Is getting an ID so onerous that it places an undue burden on the disadvantaged? Well, if it is, banks and stores are imposing a “disparate impact” on the needy. Where was Obama’s DOJ in enforcing “equal access” to check-cashing and retail services?
Obama’s DOJ is nowhere to be seen around check-cashing counters and cash registers. Getting an ID is easy. It takes some time and a little effort. Instead, the Obama’s DOJ warriors targeted efforts at purging voter rolls of invalid registrants, while denying access to the fed’s database. They didn’t hesitate hauling state officials before the federal bar for having the same condition to vote as for boarding a plane, entering a federal courthouse, and to buy booze.
Much of the media is complicit in the charade. Instead of a balanced treatment of the issue, we get a drawn out game of gotcha. Trump tweets something and many in the media rush to the “fact-checking” websites to contradict him.
They get hung up on the factoid. Proving Trump wrong is more important than the core issue. The real issue isn’t the accurate number of illegal votes, whether its 3 million, 5 million, or 346. The real contest is between maximizing voter turnout at all costs and ensuring the integrity of the vote. The two positions are at odds.
The zeal to contradict Trump is an adjunct of the zeal to show vote fraud is rare. Since it is said to be rare, measures meant to prevent it are assumed to be grounded in racial animus, xenophobia, white privilege, and the rest of the “Occupy” check list. Thus, full speed ahead to making it easier to vote than to buy toilet paper.
Did it ever occur to anyone that the alleged rarity of a crime is, quite frankly, irrelevant to the need to prevent it? For example, take murder. Murder is certainly rare in comparison to all crimes. It’s statistically infinitesimal. Following the logic of the no-ID crowd, efforts to define the act and to forestall its occurrence must be a waste of time.
Is it a wild analogy? Think again. Infinitesimal percentages are concocted by comparing a small number of occurrences with a much larger pool of instances. Applying the math to the case of voter fraud, the number of discovered occurrences is infinitesimal to the large pool of 125 million votes.
The reasoning for laws about voter fraud is the same as for laws about murder. The laws aren’t dependent on the frequency of their occurrence. The laws exist because the acts occur, unless the no-ID claque is asserting vote fraud is at absolute “0” (absolute zero is 0 Kelvin or -459F). Now that’s absolutism … and silly.
It’s safe to say that vote fraud is significantly above absolute “0”. The need to buttress the already shaky proposition of the no-vote-fraud/no-ID-laws clamor leads to the flailing about for other sources of support. Mentioning Colin Powell or court decisions is a common and worn out tactic. Neither one has much validity.
Both are examples of the fallacious exercise of argumentum ad verecundiam (argument from authority). People throw out names or opinions as if these are dispositive. They aren’t. Without more substance, their use will fill up space in a column but add nothing to the argument.

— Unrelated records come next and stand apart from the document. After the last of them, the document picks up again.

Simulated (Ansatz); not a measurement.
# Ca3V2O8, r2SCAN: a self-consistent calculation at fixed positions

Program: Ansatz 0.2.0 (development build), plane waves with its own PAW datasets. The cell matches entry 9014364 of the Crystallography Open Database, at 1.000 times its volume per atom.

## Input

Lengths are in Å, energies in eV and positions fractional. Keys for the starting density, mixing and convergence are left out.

The practice of citing court opinions is particularly weak. Court opinions on issues like voter ID laws range all over the issue landscape. One reason for the variance is the tactic of court-shopping by activists. People seek judges and courts with a history of a particular bias. Yep, bias exists in the judiciary. Just because a judge has spoken, don’t assume God has. Search long enough and you’ll find another jurist to contradict somebody.
Facetious arguments such as these only cloud an already hazy situation. The multiplicity of geographical actors in the system is astounding. Voting occurs in millions of homes through mail-in ballots, in over 110,000 polling places (a guesstimate) across the country, all managed by the 50 separate states. The interactions of this crazy quilt would overwhelm the skills of the X-Men. It’s a fertile environment for gaffes, waste, and abuse.
Some coordination among some of the states to help clean up their voter lists has occurred with the Electronic Registration Information Center of 21 states and the 30 states belonging to the Interstate Crosscheck Program sponsored by the Kansas Secretary of State. The country’s most populous state, California, doesn’t appear to belong to either club.
In the headlong rush to rock the vote, California has left a few zombies on the voter rolls. Dead people vote. One reporter for the CBS affiliate in Los Angeles found 265 dead voters, with 215 in LA County alone. 146 were Democrats. On person who went cold in 2003 nonetheless voted in ’04, ’05, ’06, ’08, and ’10. Another commuter from the grave entered it in 2004 but later roamed out to vote in ’08, ’10, ’12, ’14. 32 of the walking dead voted in 8 elections apiece.
In fact, California was the last state to come into compliance with the Help America Vote Act of 2002. It took 14 years and the final weeks before the 2016 general election for the state to make itself legal, after it rushed into online registration up to 15 days before the election, and the wave of 600,000 new registrants in the weeks before the June primary.
They don’t even record IP addresses so one enterprising soul with a laptop hanging out at Disneyland’s Star Tour could register the crowd in the waiting line. Pardon me but I’m skeptical about something called “verification”.
Compounding the difficulties is the campaign to expand the electorate into the margins of the politically casual and ignorant.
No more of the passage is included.